Tulare Western students most college ready in county

Tulare Western High School graduates 62% of students with completed A-G requirements allowing them to apply to any four year University of California

TULARE – As more and more schools begin to direct their efforts toward college and career readiness, Tulare Western High School leads the county in students who have met A-G requirements at a comprehensive site.

When it comes to students who completed A-G requirements for the 2021/2022 school year, Tulare Western High School came out on top of all the comprehensive high schools in the county according to superintendent Lucy Van Scyoc. A-G requirements are what allow students the opportunity to apply to a four year University of California. Tulare Western’s counseling department has worked to educate students on the importance of completing the necessary college ready requirements according to Leandra Garcia, assistant principal of counseling at Tulare Western.

 “The goal is that every student will graduate with some kind of post-secondary plan,” Garcia said. “We’ve worked at our vision, our mission and our [reason] why this is important.”

Tulare Western’s hard work has paid off, as 62% of students who graduated in 2022 completed their A-G requirements with a C or better according to DataQuest, a public education data analysis program. However, there were other non-comprehensive high schools around the county that had higher rates of A-G graduates.

Garcia has worked at Tulare Western for the majority of her career. She said when she began as the assistant principal nine years ago, the percentage of students who graduated with completed A-G requirements was 37%. Along with her team, they decided to make more of an effort to educate students and their families on the importance of being college ready, even as a freshman.

Garcia begins by asking freshmen what their plan is for after high school so her and her staff can plan each student’s classes accordingly. For example she said if a student wants to be a doctor and apply to UCLA, the set of classes that student would need to take are more rigorous than others.  The counseling staff is working to keep their practices consistent throughout the department as well.

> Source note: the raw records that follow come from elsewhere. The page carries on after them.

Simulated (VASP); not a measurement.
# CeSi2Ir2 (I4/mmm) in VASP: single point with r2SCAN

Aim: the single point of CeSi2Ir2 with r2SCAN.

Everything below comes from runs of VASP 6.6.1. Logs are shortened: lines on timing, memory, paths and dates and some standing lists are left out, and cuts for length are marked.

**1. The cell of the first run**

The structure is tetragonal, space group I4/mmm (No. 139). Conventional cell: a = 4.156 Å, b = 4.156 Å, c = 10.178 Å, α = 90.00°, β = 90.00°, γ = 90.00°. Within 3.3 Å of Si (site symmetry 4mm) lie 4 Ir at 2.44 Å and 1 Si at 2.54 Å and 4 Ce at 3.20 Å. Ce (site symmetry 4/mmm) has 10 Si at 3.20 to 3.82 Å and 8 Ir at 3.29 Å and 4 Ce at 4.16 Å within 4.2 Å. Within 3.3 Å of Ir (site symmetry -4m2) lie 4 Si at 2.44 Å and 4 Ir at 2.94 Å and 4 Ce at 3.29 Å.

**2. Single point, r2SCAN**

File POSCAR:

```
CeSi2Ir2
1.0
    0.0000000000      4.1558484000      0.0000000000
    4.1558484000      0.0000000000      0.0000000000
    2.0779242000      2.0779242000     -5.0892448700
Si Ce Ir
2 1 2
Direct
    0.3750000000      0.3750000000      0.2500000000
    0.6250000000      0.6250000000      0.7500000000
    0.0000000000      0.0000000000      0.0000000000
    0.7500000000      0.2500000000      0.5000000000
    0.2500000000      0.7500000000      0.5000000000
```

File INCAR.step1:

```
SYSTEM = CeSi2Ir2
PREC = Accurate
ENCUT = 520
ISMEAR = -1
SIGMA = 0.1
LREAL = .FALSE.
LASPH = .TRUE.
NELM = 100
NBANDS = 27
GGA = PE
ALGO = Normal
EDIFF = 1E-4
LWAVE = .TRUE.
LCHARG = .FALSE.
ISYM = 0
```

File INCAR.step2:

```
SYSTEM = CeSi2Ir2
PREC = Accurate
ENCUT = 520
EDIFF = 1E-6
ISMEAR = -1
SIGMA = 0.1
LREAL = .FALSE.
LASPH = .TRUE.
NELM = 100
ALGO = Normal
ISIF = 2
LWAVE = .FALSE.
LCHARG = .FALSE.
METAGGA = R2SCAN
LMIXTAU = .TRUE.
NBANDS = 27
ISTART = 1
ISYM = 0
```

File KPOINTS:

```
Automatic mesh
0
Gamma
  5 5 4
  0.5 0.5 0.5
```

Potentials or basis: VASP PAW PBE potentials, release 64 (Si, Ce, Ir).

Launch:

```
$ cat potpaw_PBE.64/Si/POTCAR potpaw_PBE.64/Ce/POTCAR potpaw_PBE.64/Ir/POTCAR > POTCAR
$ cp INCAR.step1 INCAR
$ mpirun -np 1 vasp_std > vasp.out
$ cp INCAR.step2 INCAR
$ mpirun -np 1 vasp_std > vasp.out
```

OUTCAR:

“We need to make sure that we plan all those classes accordingly. It’s really meeting with a student on a regular basis and following up with them,” Garcia said. “When we’re meeting with [students], we want to be consistent.”

On the other hand, if a student has not thought about a pathway after high school it allows them to begin thinking about it. Gacia said the majority of their students are hispanic and have parents who may not know as much about the educational system. She said when she was in high school, no one talked to her about college and she does not want that to happen to anyone else. As a result, Garcia and the counseling staff have taken it upon themselves to treat their students like family and fill that gap. 

“When we’re meeting with our students, it’s like we’re meeting with our sister or our niece, our neighbor, our child or grandchild, and we want to give them as much information on how to get to college, if that’s what they choose to do,” Garcia said.

One way Tulare Western was able to incentivise students is through providing students with a different colored cap at their graduation ceremony. Those students who completed their A-G requirements with a C or better wear a white cap versus the traditional blue or red. 

“We knew that we had to incentivize [completing the A-G requirements], because the students wanted to be recognized,” Garcia said. “So as a team we came up with ways of doing that, and the white cap [was one of them].”

This year, thanks to the Tulare Joint Union High School District school board, Tulare Western was able to hire two additional counselors for their students. There is now a ratio of around 200 students to one counselor which helps tremendously with their vision. Tulare Western principal Tou Lor said he sees the counselors around campus talking to students on a first name basis which is an important factor when building relationships.

“One of the coolest things that I’ve noticed about our counseling staff is [they are] more about one on one connection,” Lor said. “It’s not that the kids don’t know who their counselors are, they do. And a lot of that goes back down to [the counselors] taking the effort to meet with their kids individually, and keeping the kids informed about their academic progress.”

The addition of more counselors to other school sites is to help lighten the load for the preexisting counselors. This year the district implemented a Response To Intervention (RTI) class to help students who may need extra help in certain areas. The class allows students to receive help during the school day and helps them bring their grades up to a C or better. 

“We are identifying kids that are already beginning to struggle as a freshman, and we’re putting them in [the class]. They are getting extra support so they can pass the class, which is really neat,” Garcia said.

The RTI class works together with helping students complete A-G requirements as well as pass their classes to graduate. Garcia said Tulare Western has again been focusing on their freshmen and sophomore in particular. This way it allows them to see the importance of passing classes and changing their mindset according to Garcia. 

According to Kevin Covert, assistant superintendent of curriculum, technology and assessment with the high school district, it has been helpful to have feedback from educational partners, and student and parent groups on what they need. That is where the district determined the need for more counselors for their students. 

“[We have heard in past years] sometimes it’s hard to get in to see your counselor and sometimes we need more college and career counseling and stuff like that,” Covert said. “Our board has been super supportive in providing us with those resources. So we did add additional counselors to all of our sites this year.”

Other non-comprehensive high schools around the county had higher rates of A-G graduates. Harmony Magnet Academy in Strathmore graduated 82.9% of its graduates with completed A-G requirements. And behind them but not far from Tulare Western was Summit Charter Academy in Porterville with 64.4% of its graduates.